An advertisement policy for Calcutta, the draft of which was published in mid-2022, is yet to be finalised, allowing an abundance of illegal and ill-maintained billboards to line up along the streets.
Mayor Firhad Hakim told The Telegraph on Saturday that the policy will be adopted by March 2025.
The policy, once adopted, promises to reduce the number of hoardings and set a deadline for removing all temporary hoardings put up across the city ahead of Durga Puja but remain on the pavements for weeks after.
Hakim said on Saturday that the advertisement policy is now with the state municipal affairs and urban development department. The department’s nod is required before the Kolkata Municipal Corporation can adopt it. Hakim, the mayor of Calcutta, is also Bengal’s urban development and municipal affairs minister.
“The policy is now being checked by the department of urban development and municipal affairs. I am hoping that it will be finalised and adopted by March,” he said.
An official of the KMC said the mayoral council of the civic body had passed the advertisement policy. It was then placed before a session of the KMC and passed there, too. “It is now in the final step, an examination by the department. If it approves it, we can adopt the policy,” said the official.
The proposed policy has the provision for declaring some areas as no-advertisement zones. “It has also proposed that no private hoarding should be allowed on two streets — Park Street and Camac Street,” said the official. Billboards displaying messages and services rendered by government agencies can be displayed on these streets.
There is also a proposal to not allow billboards on the two sides of the Parama flyover, a stretch that has become cluttered with billboards hogging the attention of motorists.
During a drive through parts of the city on Sunday, The Telegraph found billboards next to each other, with almost no space between them, on stretches of EM Bypass, at Lake Market, at the Rashbehari crossing and at Esplanade.
Besides temporary hoardings, ones hanging from poles or railings with a bamboo frame supporting the flex were found in many other places.
A KMC official said regular drives take place to pull down illegal hoardings and billboards.

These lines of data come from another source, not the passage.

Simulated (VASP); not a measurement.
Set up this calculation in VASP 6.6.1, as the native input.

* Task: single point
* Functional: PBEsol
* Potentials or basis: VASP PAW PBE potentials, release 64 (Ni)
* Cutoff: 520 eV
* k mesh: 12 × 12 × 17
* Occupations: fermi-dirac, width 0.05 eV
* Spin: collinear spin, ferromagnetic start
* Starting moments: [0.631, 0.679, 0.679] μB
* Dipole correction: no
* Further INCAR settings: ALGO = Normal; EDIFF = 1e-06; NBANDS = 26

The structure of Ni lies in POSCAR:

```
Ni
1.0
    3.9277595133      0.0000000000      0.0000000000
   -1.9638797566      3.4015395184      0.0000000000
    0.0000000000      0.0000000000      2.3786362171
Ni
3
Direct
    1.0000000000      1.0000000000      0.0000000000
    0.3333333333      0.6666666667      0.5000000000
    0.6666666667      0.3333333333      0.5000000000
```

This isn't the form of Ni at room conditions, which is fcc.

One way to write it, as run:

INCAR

Hakim had in March 2023 said he wanted some changes in the draft advertisement policy. “I am not happy with the (draft) advertisement policy. I have suggested some changes. If you travel along roads in Kolkata, there are hoardings one after another and very close to each other,” he had said. “So many hoardings so close to each other do not allow someone sitting in a moving vehicle to register their contents.”
The Calcutta High Court recently came down on the Bidhannagar Municipal Corporation for illegal hoardings multiplying across Salt Lake and other areas in its jurisdiction. The division bench of Chief Justice T.S. Sivagnanam and Justice Hiranmay Bhattacharyya expressed its dissatisfaction about the“casual attitude of the Bidhannagar Municipal Corporation over the removal of billboards from areas falling under its jurisdiction”.